Deep Neural Networks for YouTube Recommendations

Paul Covington, Jay Adams, Emre Sargin
(RecSys ’16 Proceedings of the 10th ACM Conference on Recommender Systems, Boston, Massachusetts, USA — September 15 – 19, 2016)
Pages 191-198. 2016.
Type: Proceedings
Date Reviewed: January 15 2017

This paper provides an overview of the data representation methods applied in developing a video recommendation system for YouTube and describes the significant performance gains observed when using deep learning. YouTube as of yet remains the world’s biggest video content delivery network, and each day is responsible for recommending videos to billions of users worldwide. A YouTube recommender system presents the difficult challenge of scale (can our algorithms operate with astronomic data), freshness (how do we evaluate new videos as an observation unit in the model), and noise (how do we prevent the model from overfitting by memorizing noisy units).
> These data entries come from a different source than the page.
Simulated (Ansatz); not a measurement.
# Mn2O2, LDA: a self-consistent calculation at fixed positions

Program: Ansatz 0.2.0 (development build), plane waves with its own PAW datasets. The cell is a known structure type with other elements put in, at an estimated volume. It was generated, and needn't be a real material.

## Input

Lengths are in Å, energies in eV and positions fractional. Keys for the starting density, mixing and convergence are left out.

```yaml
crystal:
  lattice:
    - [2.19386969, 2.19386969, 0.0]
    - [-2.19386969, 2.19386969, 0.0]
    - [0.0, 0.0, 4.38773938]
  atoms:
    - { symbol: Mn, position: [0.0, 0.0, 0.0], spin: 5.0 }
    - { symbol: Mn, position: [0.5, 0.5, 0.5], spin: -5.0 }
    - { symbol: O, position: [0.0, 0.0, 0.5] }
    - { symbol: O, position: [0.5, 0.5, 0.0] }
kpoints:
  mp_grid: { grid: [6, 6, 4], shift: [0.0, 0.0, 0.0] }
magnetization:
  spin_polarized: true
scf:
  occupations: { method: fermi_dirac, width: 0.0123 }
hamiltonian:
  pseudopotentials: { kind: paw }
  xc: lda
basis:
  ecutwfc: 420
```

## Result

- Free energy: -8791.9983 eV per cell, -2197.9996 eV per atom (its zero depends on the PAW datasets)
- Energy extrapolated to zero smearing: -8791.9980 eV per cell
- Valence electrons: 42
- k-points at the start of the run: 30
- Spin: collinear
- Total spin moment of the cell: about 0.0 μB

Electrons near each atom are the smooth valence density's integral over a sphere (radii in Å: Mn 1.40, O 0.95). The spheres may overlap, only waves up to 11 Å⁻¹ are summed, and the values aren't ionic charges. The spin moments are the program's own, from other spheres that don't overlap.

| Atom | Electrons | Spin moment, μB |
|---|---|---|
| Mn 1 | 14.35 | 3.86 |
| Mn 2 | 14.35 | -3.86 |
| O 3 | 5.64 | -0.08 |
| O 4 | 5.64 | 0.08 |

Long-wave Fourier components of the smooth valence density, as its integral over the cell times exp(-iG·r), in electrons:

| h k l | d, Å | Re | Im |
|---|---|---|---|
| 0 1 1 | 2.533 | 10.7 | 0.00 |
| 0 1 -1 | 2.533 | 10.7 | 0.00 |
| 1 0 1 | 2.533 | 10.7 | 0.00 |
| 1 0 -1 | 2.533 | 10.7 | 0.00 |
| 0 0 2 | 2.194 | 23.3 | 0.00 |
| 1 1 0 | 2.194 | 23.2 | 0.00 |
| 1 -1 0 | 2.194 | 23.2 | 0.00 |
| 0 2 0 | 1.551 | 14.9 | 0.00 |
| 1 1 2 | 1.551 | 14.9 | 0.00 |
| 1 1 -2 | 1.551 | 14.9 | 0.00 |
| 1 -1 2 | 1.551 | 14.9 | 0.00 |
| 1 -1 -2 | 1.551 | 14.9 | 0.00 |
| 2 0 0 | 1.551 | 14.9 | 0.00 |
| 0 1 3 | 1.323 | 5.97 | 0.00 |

YouTube recommender system is built on Google Brain, which was recently open sourced as TensorFlow. The dataset contains approximately one billion parameters with hundreds of billions of examples. The system is composed of two neural networks for managing the different tasks of “candidate generation” and “ranking”. Typically, both are components of the learning pipeline.

The candidate generation stage takes events from the users YouTube activity history as inputs and collects a small subset (hundreds) of videos from a large corpus (i.e. a large set of video files) to produce broad personalization using the collaborative filtering technique. The ranking stage prepares the filtered videos from the “collaborative generation” stage by allocating a score to each video based on a set of features that characterize the videos and the user to build a “best” recommendation list. The highest rated videos are shown to the user as recommendations.

The candidate generation stage is set up as a multi-class classification problem that classifies a particular “video watch (wt)” at “time (t)” amidst millions of videos (i) classes from a corpus based on a user and context. An estimated nearest neighbor lookup is performed to create hundreds of candidate video recommendations from the corpus. The deep neural network utilizes a “softmax classifier” to distinguish the videos by learning user embeddings as a function of the user’s history and context. These embeddings are simply a mapping of sparse entities (e.g. individual videos and users) into a dense vector.

A procedure is used to sample out negative classes from the distribution, which is then adjusted using “importance weighing” to speed up and augment the effectiveness of training a model with millions of classes. Each sample then has its cross entropy loss function minimized for the true label and the sampled negative class.

The network architecture has a variable-length sequence of sparse video IDs which depicts users watch history mapped to a dense vector representation through the embeddings. The embeddings are trained using gradient descent back propagation updates rules with hidden-layers of Rectified Linear Units (ReLU) as activation functions.

A deep neural network allows different features from other sources to be added to the model. Binary and continuous features such as the user’s gender, logged-in state and age were normalized from real values to [0, 1] and added to the model. Adding age as a feature during model training ensures newly uploaded videos are included in the training.

Other proxy problems described to improve the model involved getting training examples from all YouTube watches, even from those found on other sites, this encouraged the model to take note of new uploads. Also, a fixed number of training examples are assigned per user to prevent a small number of active users from having an undue advantage on the loss function. Also, to avoid overfitting, the classifier ignores previous search labels and rather denotes search queries as an unordered bag of tokens so that the classifier is no longer aware of the original search label. The model also has an improved accuracy by adding features and depth to the softmax classifier.

The Ranking stage uses “video impression data” to gauge predictions for a particular user interface. A deep neural network with a similar architecture described above is used to assign scores to each video impression using logistic regression. This list is then ordered and showed to the user. The ranking process is frequently adjusted by performing live A/B testing of expected watch time per impression.

The user and video data used for training the ranking model is manually transformed into useful features. The most significant signals were those that expressed a user’s previous interactions with the item (video) and another similar item, as they generalized well across different items. Also, information created from the candidate generation state was added to the ranking model as features as well as features describing the frequency of past video impressions.

Similar to candidate generation, embedding was also used to map sparse categorical features to dense forms suitable for neural networks. Also, continuous features were normalized by centering and scaling to improve convergence of the network model.